I concede that I write this post out of selfish necessity. A week has gone by since I visited Auschwitz and I need this output to fully digest the horror. I write this blog with the heaviest of hearts. I warn you it is not for the faint or sensitive.
Why visit Auschwitz?
I was invited alongside twelve other Ministers in Wales to attend the European (Christian) Leaders Forum in Poland with a view to setting up a “network” in Wales.
I will write again about the Forum, so I will just say that it was a wonderful learning experience; we lived like Kings for a week, all thanks to the generosity of the American backers. We are all very grateful to them.
The forum was just two hour’s drive away from Auschwitz, so before the conference started we all went.

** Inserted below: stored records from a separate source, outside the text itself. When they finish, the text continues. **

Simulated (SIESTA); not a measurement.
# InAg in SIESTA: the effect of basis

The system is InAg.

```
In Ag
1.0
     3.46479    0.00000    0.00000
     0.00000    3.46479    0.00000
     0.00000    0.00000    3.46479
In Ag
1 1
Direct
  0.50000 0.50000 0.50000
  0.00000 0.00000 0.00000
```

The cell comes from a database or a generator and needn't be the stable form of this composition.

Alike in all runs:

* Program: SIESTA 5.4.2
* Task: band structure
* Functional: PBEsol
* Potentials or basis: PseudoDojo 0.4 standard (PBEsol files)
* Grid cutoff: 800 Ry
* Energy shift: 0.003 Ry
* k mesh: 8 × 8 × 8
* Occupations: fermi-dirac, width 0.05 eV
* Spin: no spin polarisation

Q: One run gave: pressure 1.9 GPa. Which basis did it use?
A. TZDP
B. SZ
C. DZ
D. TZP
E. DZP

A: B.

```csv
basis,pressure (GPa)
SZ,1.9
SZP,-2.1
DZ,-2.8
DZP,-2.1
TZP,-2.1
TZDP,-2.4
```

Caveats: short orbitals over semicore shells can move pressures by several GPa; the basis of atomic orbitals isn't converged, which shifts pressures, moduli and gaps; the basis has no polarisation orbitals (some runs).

I knew that I ‘should’ go as it was on our doorstep, but in truth I was dreading it. Being away from home is hard enough, especially for a week of study that convicts the soul. Did I need to start the week on such a low?
When we arrived outside Auschwitz (I), it was a bit like a theme park, coaches and buses filled the car park with hundreds of people queuing outside the gates. The mood was oddly jovial and it lifted my spirits. This turned into a cruelty that allowed me to fall from a higher peak when I walked through the gates and was exposed to the horrors.
Our group pre-arranged a tour guide who took us through the entrance gate with the words “Arbeit macht frei” written in the iron arch (I will come back to this later). Jewish captives would walkout under this gate each morning to the sound of an orchestra, as they began their day of hard labour.
We visited various buildings of significance throughout the camp, where the Nazi’s used to house and work the Jews and POW. We saw the firing wall where they shot women, this was next door to their dorms (notice the blacked out windows so nobody could see ). We saw the offices of the Nazi generals with Hitler’s picture still hung on the wall, the “courts” (a paradox in themselves), the gas chamber and furnaces (to burn the bodies) and Rudolf Hoess’ house, where he lived with his wife and children in perfect luxury next door to the torture.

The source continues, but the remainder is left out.